Voice 2.0 entails the concept of persons being able to transmit voice, data and video from anywhere, anytime, using their tools of choice. It’s more about convergence and accessibility to services using a common set of standards. We previously discussed the basics, and here are more concepts that fall under “Voice 2.0.”

Presence management. VoIP clients and IM networks usually have presence indicators that tell users which contacts are online or unavailable. Voice 2.0 endeavors to have this feature across all devices that a person has. One enhancement would be for the presence management system to determine whether a user is online or available on his desktop, VoIP phone, laptop, PDA, mobile phone, or office landline, and route calls and messages accordingly.

Another enhancement of the envisioned presence management systems would be that these would automatically schedule conferences and meetings based on the online patterns of members of groups and organizations. For instance, virtual meetings are best held when everyone is online, or at least a good majority can be in attendance. The presence management system would make sure of this.

One other aspect of presence management would be the ability to use different calling numbers from one device–this can even mean anonymity with the use of disposable contact numbers. Advantages of this can include the ability for one to call using his home phone, but appear on caller ID as having dialled from his office number. Or, one can use his mobile phone to call, but the other end would see a caller ID coming from a land line number.

Facsimile. Traditional faxes are incompatible with VoIP because these require circuit-switched connections. There are existing services that act as fax receiving services, and then send the digitized document via email. But these still require circuit-switched connections. New technologies are being developed such that traditional fax machines can call IP devices to transmit data, and vice versa.

Other issues. The concept Voice 2.0 also envisions to address issues like open source vs. proprietary technologies. Good examples of this are the use of Skype as the most popular consumer-grade VoIP solution (proprietary), and Asterisk, a software-based corporate PBX solution (open source).

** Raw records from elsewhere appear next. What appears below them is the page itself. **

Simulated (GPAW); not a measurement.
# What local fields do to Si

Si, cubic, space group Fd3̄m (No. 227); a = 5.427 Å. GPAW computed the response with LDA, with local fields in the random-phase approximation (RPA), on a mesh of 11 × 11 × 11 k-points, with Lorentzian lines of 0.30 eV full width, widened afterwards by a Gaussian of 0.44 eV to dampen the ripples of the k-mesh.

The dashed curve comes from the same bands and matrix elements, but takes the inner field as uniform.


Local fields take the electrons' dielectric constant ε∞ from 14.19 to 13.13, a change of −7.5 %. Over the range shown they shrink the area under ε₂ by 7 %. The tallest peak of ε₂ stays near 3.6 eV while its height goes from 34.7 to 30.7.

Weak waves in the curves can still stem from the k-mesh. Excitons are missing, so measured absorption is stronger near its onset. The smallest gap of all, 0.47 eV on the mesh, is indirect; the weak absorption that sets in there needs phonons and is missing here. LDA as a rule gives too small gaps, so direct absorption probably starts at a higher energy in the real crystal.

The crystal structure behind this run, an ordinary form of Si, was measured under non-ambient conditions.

The main point behind “Voice 2.0” is the change of the structure in telecommunications, from centralized to user-oriented. The control over the flow of data, voice and video is increasingly moving towards the user rather than centralized operators. This is largely because of the increasing popularity of IP-based solutions, which does away with the need for expensive exchanges and circuits, which are replaced by the Internet pipes, which have already been laid out. The concern now would be to determine set standards that can be used to run the various applications.